Are there subtle differences from languages using the Latin alphabet involving letters?

I got this reference from the video (linked) where he's talking about the differences between Mandarin and Japanese, mainly involving 漢字 which is present in both languages but there are actual differences (besides simplified or traditional characters) associated with either printed text and handwritten formats, kind of like this:

I mean, it's literally the same word in both languages but they're different if you look closely. No wonder why people mistake Japanese for CHINESE! It's infuritating when you know what Kanji actually looks like and how it's pronounced. The issue is that characters for the most part inherit same unicode between Japanese & Mandarin.

Mainly talking about word processors and how Kanji / Hanzi is encoded onto computers, what ends up happening is that they overlap depending on the font used (as Japanese has it's own font set while Mandarin uses a completely different one). Look at it like this, which language is the "A" looking letter from (shown below):

Both use the same font, but have the stroke on top facing different directions indicating they are from different languages. However if one doesn't pay close attention to the letters present within a word, they can face confusion over which language it belongs to. That's the kind of crap happens when discussing Kanji or Hanzi.

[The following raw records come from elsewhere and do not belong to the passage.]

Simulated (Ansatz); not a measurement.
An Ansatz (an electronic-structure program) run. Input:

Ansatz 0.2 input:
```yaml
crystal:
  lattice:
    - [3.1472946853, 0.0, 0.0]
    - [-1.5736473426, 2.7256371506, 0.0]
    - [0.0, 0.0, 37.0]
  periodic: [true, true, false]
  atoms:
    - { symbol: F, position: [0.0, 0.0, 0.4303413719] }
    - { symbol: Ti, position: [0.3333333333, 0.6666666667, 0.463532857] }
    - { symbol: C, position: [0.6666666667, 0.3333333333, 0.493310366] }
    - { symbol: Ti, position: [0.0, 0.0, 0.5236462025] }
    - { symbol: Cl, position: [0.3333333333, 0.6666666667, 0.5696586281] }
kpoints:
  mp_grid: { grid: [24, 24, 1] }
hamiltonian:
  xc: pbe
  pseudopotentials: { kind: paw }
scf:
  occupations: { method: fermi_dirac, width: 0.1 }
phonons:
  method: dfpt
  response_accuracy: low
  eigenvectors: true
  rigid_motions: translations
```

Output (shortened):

For example, the unicode for 軍 is U+8ECD which is present in both Japanese and Mandarin. Basically, the same as to why the letter "Í" (U+CD) appears in multiple languages like Spanish, Portuguese, Icelandic, Hungarian, Czech all inherit unicode U+CD so you may get mixed results in one of those languages.

View original on lemmy.zip

Comments7

Hapankaali

lemmy.world

Both use the same font, but have the stroke on top facing different directions indicating they are from different languages.

Languages using the Latin alphabet use varying sets of diacritics, often to introduce ways to express sounds that may not have been present in (Vulgar) Latin. A particular diacritic or diacritic-letter combination can generally not be associated with any specific Latin-script-based language, of which there are many hundreds if not thousands (depending on where one draws the line between language and dialect). An interesting example is Vietnamese, a tonal language using the Latin alphabet, which uses a large number of diacritics to express tonality.

𝕱𝖎𝖗𝖊𝖜𝖎𝖙𝖈𝖍

lemmy.world

If the question is whether the Latin languages use letters differently: yes, every language is different?

I can speak for English, Spanish, and French. English is a bastard language with more exceptions than rules, as we all know. Spanish mostly uses accents as a pronunciation guide with some exceptions, whereas French accents change the letter sound more consistently. Both can change the meaning. French uses ç but not Spanish, and Spanish uses ñ exclusively. French is much more contextual.

Sp: "Si llego a tiempo" (if I arrive in time) vs "Sí, llegó a tiempo" (yes, he arrived in time). Same general sound, different emphasis.

Fr: «Bon mais sale» (good but dirty) vs «bon maïs salé» (good salted corn). Wildly different sounds and even syllable counts.

HobbitFoot reply

thelemmy.club

I feel like, to add on it, letter combinations also yield wildly different sounds in different languages. For instance, "ll" in English sounds like an "l" while in Spanish it sounds like a "y".

𝕱𝖎𝖗𝖊𝖜𝖎𝖙𝖈𝖍 reply

lemmy.world

In French, «queue» rhymes with euh, «clown» rhymes with spoon, and «comment» sounds like c'mon. The Spanish ñ is closest to the French gn («mignon») and English ny/ni ("canyon", "onion"). Don't get me started on the R sounds.

quediuspayu reply

lemmy.dbzer0.com

...it sounds like a "y"

That is called yeismo and is caracteristic of some dialects, the traditional pronunciation is /ʎ/,

quediuspayu reply

lemmy.dbzer0.com

I must say that Ç is also present in both Catalan and Portuguese.

blackbrook

mander.xyz

Yes different languages use different sets of characters, most of them overlapping in the case of Latin derived characters. It would be vastly less convenient if there was a completely different set (with mostly the same characters) for every single language. And what about variants over time and region and dialect? So it is much better to model them as subsets of the same larger character set. Note that À and Á are different characters with different Unicode symbols.

The human world is messy with lots of inconsistencies and irregularities, particularly from pre-computer times because humans just deal with them and tolerate mistakes. This is a challenge for modelling properly in computer systems. It does not surprise me that there are even bigger challenges around this for Kanji / Hanzi.